I was excited to make my way through the recently launched Fullers & Friends 6-pack of beers, which I recently got hold of at Waitrose.
Each beer concept and recipe is designed at each craft brewery, then it is brewed for production at Fuller’s Griffin brewery.
Find out about each of the beers below but first: Go out and get yourself this or several boxes. It would make a great gift!
Galleon – Dry Hopped Lager
Fuller’s x Fourpure, Bermondsey London
This lager is brewed in conjunction with London-based Fourpure and uses Loral, an American hop I’m not too familiar with.
Fourpure are known for making their excellent pills, and this has the same clean taste you’d expect.
It’s pale straw in colour, with minimal carbonation.
There’s a fruitly scent, but it is thirst-quenchenly dry and crisp.
Hints of lemon mixes with cereal and biscuit flavours, as you’d expect from a good lager.
Rebirth – ESB
Moor Beer Company, Bristol
This beer had a lot of Fuller’s fan excited, and rightly so.
Extra Special Bitter is a style Fuller’s themselves created, and it’s well respected, even today.
This uses the original 1971 recipe and adds to it, with hops used from all over the globe to add to it’s deep, complex taste.
Matariki New Zealand Saison
Marble Beers
This one grew on me, fruity on the nose, but dry with unmistakable slight tartness from the yeast.
Would be great in warmer months and an accessible beer for those less familiar with the style.
New England IPA
Fuller’s x Cloudwater, Manchester
New England IPA (NEIPA) is the beer style which seems to have stirred up all kinds of controversy this year, but this is not in the same bracket as most murky hop-bombs.

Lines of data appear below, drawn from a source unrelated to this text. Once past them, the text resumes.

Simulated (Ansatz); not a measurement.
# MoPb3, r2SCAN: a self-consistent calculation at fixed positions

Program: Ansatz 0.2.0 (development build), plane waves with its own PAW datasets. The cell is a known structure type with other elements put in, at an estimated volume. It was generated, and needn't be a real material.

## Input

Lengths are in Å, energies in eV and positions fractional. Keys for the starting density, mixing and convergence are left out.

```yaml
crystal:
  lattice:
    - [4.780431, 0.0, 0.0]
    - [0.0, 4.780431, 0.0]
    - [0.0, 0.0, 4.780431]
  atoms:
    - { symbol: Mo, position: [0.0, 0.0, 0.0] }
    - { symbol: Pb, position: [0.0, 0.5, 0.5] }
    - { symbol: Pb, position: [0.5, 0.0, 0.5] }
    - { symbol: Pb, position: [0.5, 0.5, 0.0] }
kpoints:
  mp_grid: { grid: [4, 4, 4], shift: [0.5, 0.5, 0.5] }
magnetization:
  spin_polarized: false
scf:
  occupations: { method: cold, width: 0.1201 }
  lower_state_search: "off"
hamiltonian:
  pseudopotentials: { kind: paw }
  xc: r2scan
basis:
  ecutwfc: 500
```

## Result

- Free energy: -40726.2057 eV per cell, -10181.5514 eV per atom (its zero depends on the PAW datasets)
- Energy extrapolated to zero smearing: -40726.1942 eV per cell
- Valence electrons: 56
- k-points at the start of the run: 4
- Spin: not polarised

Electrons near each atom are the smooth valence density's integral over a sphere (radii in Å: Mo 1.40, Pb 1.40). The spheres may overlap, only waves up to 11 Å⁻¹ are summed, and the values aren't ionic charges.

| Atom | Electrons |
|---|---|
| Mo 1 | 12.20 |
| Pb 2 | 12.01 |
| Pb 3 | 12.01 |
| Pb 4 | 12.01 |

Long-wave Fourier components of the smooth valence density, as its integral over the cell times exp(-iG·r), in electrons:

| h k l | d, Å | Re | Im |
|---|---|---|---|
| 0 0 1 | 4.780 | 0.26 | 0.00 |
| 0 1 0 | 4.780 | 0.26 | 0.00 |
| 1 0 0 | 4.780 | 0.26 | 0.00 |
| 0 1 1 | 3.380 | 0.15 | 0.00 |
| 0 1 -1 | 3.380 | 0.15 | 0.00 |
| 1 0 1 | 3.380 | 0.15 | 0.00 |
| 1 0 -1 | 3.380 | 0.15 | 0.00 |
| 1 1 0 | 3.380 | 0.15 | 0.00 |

It still looks like a beer and tastes like a beer, with caramel balancing out the fruit – and with a smooth mouthfeel of the NEIPA style.
A dialled down version of a NEIPA which works for me.
Overall, an excellent collaboration for Fuller’s, with Cloudwater being one of the hottest breweries in the UK, and which showcases strengths of both parties.
Flora & The Griffin
Fuller’s x Thornbridge
This beer sees Fuller’s (the Griffin), team up with Thornbridge (the Flora).
It’s recipe includes rye malt which gives this 7% ale plenty of spice.
Really enjoyed this, and I’d certainly like to try more of it, especially as I seem to have developed a love/hate relationship to red ales this year.
Peat Souper – Smoked Porter 7%
Hardknott brewery, Cumbria
This beer reminded me of a good peaty whisky, with plenty of bold smoke and peat on the nose.
Harking back to a different age, this style used to be the beer drunk throughout London. Some malt would have been heated with wood, and the toasted malt in porter matched well with the hard London water.
Let it warm up and you have a winner for spending an evening by a log fire, imagining you are reading by gaslight.
The smoke may be too much for some people, but I’m a fan – especially when paired with the right food.
I’m very keen to try this on cask, if it’s ever available.
Similar beers in this vein which I’ve had are London Smoke and Beavertown’s Smog Rocket.
A Rarity for Supermarkets
These kinds of collaborations in the Supermarket is great to see.
In each case, the breweries collaboration has showcased their skills on relevant styles which reflect their personality.
As well as this, I am sure that some of these styles will be very new to a lot of people, as well as introduce exciting new breweries from across the country.
For just £12 a box, it would be hard pushed to find anything better which is so easily available on shop shelves.
- I got this at the King’s Cross in Granary Square, London.
- I’ve also seen it in Oxford Street Waitrose, which is inside John Lewis.